We had our first customer running a Drupal site make the front page of digg.com yesterday and have some interesting observations. My hope in posting this thread is 2 fold - 1) to provide some information to users of Drupal on how to better optimize their install and 2) provide some feedback to the drupal development team.
First off, we run a clustered environment, where all services are separated onto dedicated resources (so, control panel, dns1, dns2, web, email, mysql, etc) are all located on separate servers.
As soon as our clients site (www.medopedia.com) made the home page of digg.com, our server loads sky rocketed. The link to the digg.com reference:
Web Server - Dual Xeon, 4 GB RAM, SCSI Drives, baseline load average (before digg effect) = 0.50
MySQL Server - Dual Xeon, 8 GB RAM, SCSI Drives, baseline load average (before digg effect) = 0.20
As soon as the site was featured on digg.com, the web server load shot over 40 (effectively rendering service unavailable) and the mysql server load increased slightly.

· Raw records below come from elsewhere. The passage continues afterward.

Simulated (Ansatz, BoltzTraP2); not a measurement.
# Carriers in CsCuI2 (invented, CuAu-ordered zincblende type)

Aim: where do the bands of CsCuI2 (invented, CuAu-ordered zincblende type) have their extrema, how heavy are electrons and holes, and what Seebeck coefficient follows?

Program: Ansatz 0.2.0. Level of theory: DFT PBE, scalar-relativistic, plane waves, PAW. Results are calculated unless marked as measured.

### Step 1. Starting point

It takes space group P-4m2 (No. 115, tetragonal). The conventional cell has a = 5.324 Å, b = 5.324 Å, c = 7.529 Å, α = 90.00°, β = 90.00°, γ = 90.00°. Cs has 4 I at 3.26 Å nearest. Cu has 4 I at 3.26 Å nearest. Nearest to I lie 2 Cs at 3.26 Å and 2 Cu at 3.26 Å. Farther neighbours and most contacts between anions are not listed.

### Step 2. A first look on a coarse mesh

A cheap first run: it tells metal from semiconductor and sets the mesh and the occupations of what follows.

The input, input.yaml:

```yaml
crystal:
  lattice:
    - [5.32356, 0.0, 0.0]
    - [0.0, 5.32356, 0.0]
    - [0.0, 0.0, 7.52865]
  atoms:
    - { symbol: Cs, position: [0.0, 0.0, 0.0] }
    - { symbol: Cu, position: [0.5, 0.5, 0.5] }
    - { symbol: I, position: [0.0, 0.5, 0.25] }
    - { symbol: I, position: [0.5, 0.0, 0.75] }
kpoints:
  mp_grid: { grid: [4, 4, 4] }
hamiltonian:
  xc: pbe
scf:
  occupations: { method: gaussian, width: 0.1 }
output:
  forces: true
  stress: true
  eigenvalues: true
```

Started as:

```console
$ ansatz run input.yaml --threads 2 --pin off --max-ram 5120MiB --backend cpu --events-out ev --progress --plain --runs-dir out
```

cache was already enabled on this site. However, adding the following directives (gzip) to .htaccess reduced the load of the web server to below 6
mod_gzip_item_include file \.(html?|txt|css|js|php|pl)$
mod_gzip_item_include handler ^cgi-script$
mod_gzip_item_include mime ^text/.*
mod_gzip_item_exclude mime ^image/.*
mod_gzip_item_exclude rspheader ^Content-Encoding:.*gzip.*
After a couple of outages on this particular web server, we were able to stabilize load and the clients site remained up for the rest of the duration of their front page listing. However, I am a little concerned about drupal here, as it does not seem to perform as well as other CMS solutions we regularly use (ie Joomla). We have been watching Drupal for quite some time and are anxious to include it in our supported applications list - its a wonderful solution, supports pgsql and clients love it - however, we need to be able to handle these sorts of loads without issue in a shared environment in order to take on this application. Even with the various modifications we made to the web server as well as .htaccess changes, etc - a load average of 6 on a server dedicated to web service only is still far too high for this amount of traffic. We will regularly see 2-3 times the traffic from a Joomla site and loads will not reach much above 2 - this is without any specific optimization, caching, etc... My concern is that a presence on digg.com crashed our server until we were able to identify the issue and modify the install so that loads could be sustained - and this just makes us, as providers, look bad.
I would like to see Drupal further improve this product with respect to server resource utilization. I believe the queries can be cleaned up and streamlined to reduce relative server load during periods of high traffic burst. Obviously we understand that Data Base driven applications will inherently produce higher loads then static sites for example - however, I see no reason, based on our experience with other solutions, that the relative load affect of drupal under higher then normal loads cannot be further optimized.
Your thoughts, comments and any other suggesstions towards optimizing Drupal in a shared environment are all welcome.